Rock radio sensations Disturbed, who've sold an impressive 11 million albums worldwide in the past decade, are working on their next album, 'Asylum,' due out this summer via Reprise. The band is self-producing the follow-up to the platinum-selling 'Indestructible,' which could be a term suitable to the band's iron-willed tenacity and ability to write hits!

Perhaps 'Asylum' is a return to the band's heavier, more 'unstable' roots, which were evidenced a decade ago when they arrived on the scene with 'The Sickness.' Do you remember when David Draiman would come on stage in a straitjacket?

Noisecreep chatted with guitarist Dan Donegan for this exclusive studio report while the band was mixing the already-tracked record in Los Angeles.

Do you enjoy self-producing?

Even from the first album, we knew our direction, our sound. We never used a producer in the role of shaping songs. That added pressure is good for us. It makes us step up to the plate and deliver, since we like that challenge. We know what we want. Everyone knows that their performance and delivery needs to be there. We just know how to work with each other. Producers are middle men and good in the case when we are butting heads or are having friction or differences of opinion. But we respect each other and there are moments where we have differences, but we're passionate about we are doing! So far, so good! We're getting the results we want out of it.

Have things been going smoothly in the studio?

There is always some sort of black cloud over our heads. We moved to another Chicago studio, since Johnny K bought a new place, so we've been working the bugs out of transferring everything over to a new space, so that's about technology and the things that happen during a move. But overall, we're happy. The tones are great, and I have no horror stories.

Can you clarify the writing process for us?

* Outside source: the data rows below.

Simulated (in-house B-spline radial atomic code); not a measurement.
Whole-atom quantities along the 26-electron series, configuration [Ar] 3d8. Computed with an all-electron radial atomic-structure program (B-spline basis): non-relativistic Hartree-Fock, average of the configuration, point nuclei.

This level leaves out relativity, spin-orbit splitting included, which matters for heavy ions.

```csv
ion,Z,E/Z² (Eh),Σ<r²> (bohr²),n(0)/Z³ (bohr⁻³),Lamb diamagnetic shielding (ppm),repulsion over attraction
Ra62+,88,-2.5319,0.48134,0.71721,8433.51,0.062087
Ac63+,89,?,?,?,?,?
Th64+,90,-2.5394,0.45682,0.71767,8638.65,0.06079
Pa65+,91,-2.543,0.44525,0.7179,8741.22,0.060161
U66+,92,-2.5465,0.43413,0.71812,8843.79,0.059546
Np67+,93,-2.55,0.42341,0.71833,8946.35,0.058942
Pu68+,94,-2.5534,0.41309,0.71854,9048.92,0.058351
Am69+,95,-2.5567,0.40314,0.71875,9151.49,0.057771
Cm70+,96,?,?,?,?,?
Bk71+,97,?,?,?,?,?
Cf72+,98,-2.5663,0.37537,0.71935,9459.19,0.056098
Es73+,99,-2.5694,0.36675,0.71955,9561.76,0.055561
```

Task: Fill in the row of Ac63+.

At the end of a tour cycle, we look forward to getting home and sleeping in our own beds. We're burnt out from all the travelling and living out of a suitcase. But when we come home, for me personally, I am home a few weeks and I don't know what to do with myself. I wanted to start on material right away, since [drummer] Mikey [Wengren] had a baby on the way! We started writing in August, so we had enough done up to when daughter was born, so he would be able to take a little break and be a daddy for the first time. It kept me busy through the winter.

Was the winter conducive to writing?

I love writing in the winter. It was so cold and miserable, and there is nothing you want to do outside.

Did the bitter cold influence what you wrote?

Maybe to some extent. I don't want to be too comfortable. The type of music we write ... it's good to have those certain things that make it uncomfortable. All the guys has moved out a bit. I am the only one in Chicago. Mike moved to Milwaukee, and he made the drive every day ... David moved to Texas, so he would fly in and rent a place. We had long drives to the studio, with the snow and cold. That made us totally focused.

Where is your brain at, 10 years and 11 million albums later?

It has been a great ride for us. We have more fire in us. We get excited when we write new songs, and when we have new albums coming out. I hope that we always have the fire to play and create music that moves us. We don't second guess what we do or try to figure out what radio is looking for. We do what comes naturally

Apparently, radio likes what you do naturally, since you have had some many rock radio smashes. Can you discuss some specific songs on 'Asylum'? It's a very stark title.

The title track has attitude, and it's our lengthiest song. It's got a bit of an instrumental piece at the front, and I think the song is seven and a half minutes long, something we've never done before. I wanted to explore and experiment a bit and get more of that attitude to some of the music. There are a few things we've not touched on before, in terms of subject matter. And it's something I am proud of.

What subjects?

'Another Way to Die' is about the acknowledgment of global warming. We took a different approach. We've done, what, 70-80 songs in our career? We don't want to rehash old ideas. I was thinking of global warming issues. David already had the title and melody, and I made a suggestion to him about global warming. We're not trying to be environmentalists, but maybe our choices in life and the ignorance of how we live is leading us to another way to die and effecting the food chain.